Having ruined nearly every city in the east and midwest, the failed labor unions are looking to the final frontier in their War on America as they plan a big push in southern states. Good luck with that. Let’s hope they bankrupt themselves in this uphill battle.
The AFL-CIO, at its quadrennial convention this week, adopted a resolution to come up with a “Southern Strategy” that includes “a long-term commitment to organize the South.” Union officials told The Hill that the labor movement needs to follow the workforce, which is moving down south, as well as learn how to better operate with right-to-work laws in the region designed to weaken union power.

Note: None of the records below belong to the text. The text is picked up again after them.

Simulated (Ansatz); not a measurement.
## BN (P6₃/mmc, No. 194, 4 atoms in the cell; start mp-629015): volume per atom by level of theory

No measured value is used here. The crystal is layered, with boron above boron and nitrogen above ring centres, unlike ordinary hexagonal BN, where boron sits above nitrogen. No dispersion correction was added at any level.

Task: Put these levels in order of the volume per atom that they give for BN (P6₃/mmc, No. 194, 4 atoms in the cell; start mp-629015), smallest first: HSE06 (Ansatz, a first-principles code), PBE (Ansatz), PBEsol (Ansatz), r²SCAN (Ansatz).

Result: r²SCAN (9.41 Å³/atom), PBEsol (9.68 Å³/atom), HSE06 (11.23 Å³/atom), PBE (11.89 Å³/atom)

Linda Bridges, president of the Texas AFT, a teachers’ union, said only bringing more workers into labor will lead to changes in the South’s laws that restrict labor’s influence.
“Just because most of the workers are in right-to-work states, it’s time that we have real strategies about how to organize, about how to bring them into the labor movement in great numbers. I think that’s how we eventually change the laws in the South, through organizing,” Bridges said.
Facing what AFL-CIO chief Richard Trumka called a “crisis” of membership, officials took the dramatic step at their annual convention of adopting a resolution that invites anyone in the country to join, regardless of union affiliation.The move faced stiff resistance from union officials who fear the AFL-CIO’s primary mission of representing workers will be left behind if the federation becomes a mouthpiece for liberal and progressive groups.